As heat is applied to water above the critical pressure, the temperature rises, water molecules are gradually agitated, inter-molecular space increases uniformly, and fluid becomes less dense. Thus, at the critical point the liquid and gas phases of any fluid become a single supercritical phase. The transition from the dense-phase water with a compact molecular arrangement to a wide-spaced random arrangement of vapor is uniform. No internal bubbles are formed. Specific enthalpy changes uniformly and all other physical properties change continuously from liquid to vapor state with a gradual rise in temperature. Near to the critical point, small changes in pressure or temperature result in large changes in density. Thus, the density difference between the liquid and vapor phases reduces sharply.

The benefit of adopting supercritical technology in fossil fuel-fired power plants is not restricted to improvement in generating efficiency alone. Efficient operation of supercritical power plants leads to burning less fuel and consequently less SOX, NOX, and CO2 emissions, which would in turn reduce global warming as well. The relative improvement in efficiency that can be achieved with a supercritical plant compared to a subcritical plant is presented in Table 2.2.

Table 2.2

Relative efficiency improvement of supercritical plant over a subcritical plant [15]

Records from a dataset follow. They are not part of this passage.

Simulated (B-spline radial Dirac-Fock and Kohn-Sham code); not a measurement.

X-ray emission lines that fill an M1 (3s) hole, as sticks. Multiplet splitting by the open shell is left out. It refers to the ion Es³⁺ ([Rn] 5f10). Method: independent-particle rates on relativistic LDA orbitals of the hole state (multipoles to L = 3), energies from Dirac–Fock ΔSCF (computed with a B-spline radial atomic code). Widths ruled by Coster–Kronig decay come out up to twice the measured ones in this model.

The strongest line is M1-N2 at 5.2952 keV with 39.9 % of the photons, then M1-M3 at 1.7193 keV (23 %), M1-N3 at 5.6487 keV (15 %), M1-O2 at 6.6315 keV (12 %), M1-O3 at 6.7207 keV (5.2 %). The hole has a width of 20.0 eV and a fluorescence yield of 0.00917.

Parameter Increase in superheat steam pressureby 9.0 MPa Increase in superheat steam temperature by 28 K Increase in reheat steam temperature by 28 K Increase in feedwater temperature by 28 K
GAIN IN EFFICIENCY, % 2.2 1.0 0.7 0.8

Image

2.10.2 Steam-water circuit

Supercritical boilers do not have boiler drums. This type of boiler consists of a number of parallel circuits connected by inlet and outlet headers. Pressurized water enters the circuit at one end and leaves as superheated steam at the other end (Figure 2.26). As water absorbs energy it gradually expands in volume without internal bubbling and acts as extremely dense gas. Feedwater enters the bottom header of the economizer and passes upward through the economizer elements and then enters the evaporator, located downstream of the economizer.

image
Figure 2.26 Steam water circuit – natural circulation and once-through boilers. Source: Fig. 26, Page 5-18, STEAM Its Generation and Use (41st Edition). The Babcock and Wilcox Company.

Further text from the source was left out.